He and Lutes will tell you it is a team effort, beyond the actual coaches and players on the field.
Tracy Patkunas serves as game-day coordinator and is instrumental in working with businesses to secure "buddies" who volunteer and assist players before, during and after games.
Barnes has livened up the atmosphere with his volunteer work as announcer and disc jockey.
"That guy shows up every Sunday and I think he kind of makes it go," Wright said. "He plays the music and the kids love to hear their names called out."
It brings a big-league feel, helping players with challenges smile inside and out.
The league also provides a competitive outlet, particularly among the older participants. Wright relishes seeing "the joy on their faces at being competitive and just enjoying the baseball experience."
Many of us share that with the Miracle League players. We love the game and the excitement it can generate.
Sunday also is the 35th anniversary of "The Sandberg Game," the 1984 Wrigley Field contest between the Cubs and Cardinals in which Ryne Sandberg hit two game-tying home runs off of Bruce Sutter in an extra-inning victory.

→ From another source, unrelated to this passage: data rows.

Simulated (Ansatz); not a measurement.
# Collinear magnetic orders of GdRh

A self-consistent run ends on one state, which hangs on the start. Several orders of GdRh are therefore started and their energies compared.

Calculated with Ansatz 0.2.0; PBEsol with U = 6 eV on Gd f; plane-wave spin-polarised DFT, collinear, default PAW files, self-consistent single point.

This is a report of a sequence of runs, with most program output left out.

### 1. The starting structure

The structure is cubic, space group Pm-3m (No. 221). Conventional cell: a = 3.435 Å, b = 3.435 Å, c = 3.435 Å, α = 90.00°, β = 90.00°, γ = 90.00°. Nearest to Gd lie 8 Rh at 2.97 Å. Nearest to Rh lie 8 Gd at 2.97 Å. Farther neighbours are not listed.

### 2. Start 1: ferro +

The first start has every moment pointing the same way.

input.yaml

During a Chicago radio interview Saturday, broadcaster Bob Costas said it remains the most exciting and memorable regular-season game of his Hall of Fame career.
Sunday's Miracle League action won't be nationally televised like "The Sandberg Game." There won't be 40,000 screaming fans. None of that will matter to the players, who'll be playing the game Sandberg played.
It's what Bill Wright wanted. Ten years in, it should be celebrated.